In order to check that this circuit is behaving we compare P32 with a signal which should coincide with it and which is obtained in another way, stimulating an SOS signal when there is failure. This forms one of the monitoring devices. We are not showing many of them in the present circuits (Fig. 14).
The timing system for the selection of minor cycles is quite simple, consisting chiefly of a ‘slow counter’ SCA, which counts up to 255 in the scale of 2, keeping the total in a delay line of length 8. The pulses counted are restricted to appearing at intervals which are multiples of eight. As shown (Fig. 15) it is counting the pulses P 10. The suppression of the outputs at P 9 prevents undesirable carries, from the most significant digit to the least.
The information in CD and CI being in dynamic (time) form is not very convenient for control purposes. We therefore convert this information into static form, i.e. we transfer it on to trigger circuits (Fig. 16).

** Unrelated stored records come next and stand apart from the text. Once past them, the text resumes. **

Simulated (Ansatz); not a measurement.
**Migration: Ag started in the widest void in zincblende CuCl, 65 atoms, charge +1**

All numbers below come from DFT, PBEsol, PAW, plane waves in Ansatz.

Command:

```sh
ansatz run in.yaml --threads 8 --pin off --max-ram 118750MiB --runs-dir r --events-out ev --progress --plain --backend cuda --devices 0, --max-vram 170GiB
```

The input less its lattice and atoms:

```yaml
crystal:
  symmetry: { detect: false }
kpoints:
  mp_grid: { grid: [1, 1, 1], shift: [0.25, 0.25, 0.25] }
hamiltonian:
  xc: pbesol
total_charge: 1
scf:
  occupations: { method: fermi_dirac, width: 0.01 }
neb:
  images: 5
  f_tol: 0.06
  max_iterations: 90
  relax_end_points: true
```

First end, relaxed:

It will be convenient to make use of a symbolic notation in connection with the valve circuits. We write A & B (or manuscript A & B) to mean ‘A and B’. If A and B are thought of as numbers 0 or 1 then A & B is just AB. We write A v B for ‘A or B’. With numbers AvB is 1-(1-A)(1-B). We also write ~A (manuscript ~A) for ‘not A’ or 1-A. Other logical symbols will not be used. Where a whole sequence of pulses is involved, it is to be understood that these operations are to be carried out separately pulse by pulse. We shall combine these symbols with the symbol + which refers to the operations of the adder. Thus for example (A + (P3 v P4))& -P5 means that we take the signal A and add to it a signal consisting of pulses in positions 3 and 4 and nowhere else (addition in the sense of the adder circuit), and that we then suppress any pulses in position 5, as in Fig. 17. We will also abbreviate such expressions as P5 v P6 v P7 v . . . P19 to P5-19, and expressions such as A & P14-18 to A 14-18.
In circuit diagrams we have the alternatives of showing the logical combinations by formulae or by circuits. There is little to choose but there may be something to be said for an arrangement by which purely logical combination is not shown in circuit form, in order that the circuits may bring out more clearly the time effects.
We have agreed that there shall be two kinds of instructions, A and B. These are distinguished by CI 3. The standard forms for the two types of instructions are:
Type A. Carry out the CA operations given by digits CI 5-32, and construct a new CD according to the equation CD = (CD’ + P19) & - P17.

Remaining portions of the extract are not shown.